KNIVES OUT

Right.

Some of you readers may have noticed that Radiohead have got a new record coming out. Goodness knows how, there’s barely been a mention of it on the web or in the music press after all. Oh, wait, excuse me while I utter a weak consumptive laugh and spit bloody bile into a handkerchief. Judging by the ever-growing shitstorm of expectations and expectorations around Kid Arse, you’d have thought a second moon had been seen in the sky and Thom Yorke, pinch-faced poster boy for self-pitying prigs the world over, had been the first man to walk on it.

And for what? The oldest trick in the pop star’s book – make that the oldest trick in the history of human fucking culture. You have a hit. You have another one. You then make something difficult in the sure and perfect knowledge that people will buy it anyway, and you look incredibly brave, all the way to the bank. And it works, every bastard time. Yorke, that weeping sore on the face of pop, has taken things a step further, showing a cynicism so monstrous I might find it admirable if he wasn’t such a mealy-mouthed puswit. He’s already dropped strong hints that Kid Atrocious will be swiftly followed up by an album of ‘proper’ songs, administering another fleecing to the fanbase while keeping the little lambs loyal. He has his artistic cake, the fans eat shit.

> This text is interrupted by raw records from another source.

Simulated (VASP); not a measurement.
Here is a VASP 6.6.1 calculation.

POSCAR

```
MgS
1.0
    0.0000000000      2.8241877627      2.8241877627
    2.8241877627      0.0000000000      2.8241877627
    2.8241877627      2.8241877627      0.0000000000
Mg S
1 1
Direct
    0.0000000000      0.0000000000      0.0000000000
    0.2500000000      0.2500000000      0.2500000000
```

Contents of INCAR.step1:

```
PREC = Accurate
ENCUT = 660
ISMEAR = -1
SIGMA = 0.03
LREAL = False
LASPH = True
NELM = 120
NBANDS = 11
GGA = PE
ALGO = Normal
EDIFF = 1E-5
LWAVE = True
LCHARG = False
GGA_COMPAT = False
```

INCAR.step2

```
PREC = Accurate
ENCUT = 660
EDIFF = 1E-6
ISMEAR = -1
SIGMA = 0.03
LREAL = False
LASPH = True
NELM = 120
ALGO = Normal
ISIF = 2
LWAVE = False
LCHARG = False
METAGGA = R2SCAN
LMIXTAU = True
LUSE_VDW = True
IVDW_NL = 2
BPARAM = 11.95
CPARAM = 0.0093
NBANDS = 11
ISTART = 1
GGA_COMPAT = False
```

Believe me, I’m as horrified as Thom’s accountant that I’ve been able to hear Kid Abcess early: three weeks more of my life without this preposterous mewl of a record would have been three sweet, sweet weeks. That said, the Napster thing has certain advantages – the ?14.99 a Radiohead fan might save on Kid Abysmal could possibly go on shampoo, clearasil, Prozac, or maybe just trepannation.

And maybe for some fans this most useless of records will help break Thom’s clammy grip on their tastes. Already some are making disappointed noises – Kid Abominable is the equivalent, they might say, of Shakespeare following up Hamlet with a new play whose characters are a tree and a dead fish, written using only the letter ‘g’. (“10.0! A masterfull piece of stage-crafte!” – Sir Brent Of Crescenzo, Pitche Forke).

These footling sycophants miss the point that OK Cash Register, while a thousand times better than the eternal parade of bum that is Kid Aaaaaarrrrgggghhhh, was in itself a dreadful monument to Millennial navel-gazing. Buying it was the cultural equivalent of shagging someone disasterous at a pre-2K doomsday party, and the world needed a new Radiohead record as much as you needed a dose of the crabs come January 1. Kid Actionable‘s title apparently refers to the ‘first human clone’, implying that the lights on the band are really quite blinding when they’re up on stage. The actual content of the record has zero to the power of fuck-all to do with this rotten concept, which is probably the only positive thing you can say about Kid Agony.

So what’s it sound like, Tanya? Like my ears being scraped out by vinegar-tipped apple corers, dear reader. No, it sounds like a crap IDM record, obviously. A really, really, crap one, with electronic tones in every shade of grey and Thom Yorke, Crown Prince Twat of the Royal House of Twat, moaning over the top of it. “Yesterday I woke up sucking a lemon” he begins. And today you wake up selling a lemon: congratulations. And, oh of course the band try their hand at free jazz (still the surest sign of wankerdom ever devised – when oh when will bands learn that free jazz is called so because no fucker would buy it). Kid Anus is possibly the flattest, drabbest, most shoulder-shrugging pathetic LP I’ve ever had the opportunity to hear. It’s the sound of an unpleasant man wiping his arse on your money and goodwill. He wants you not to buy it, for Christ’s sake! The least you could do is oblige him.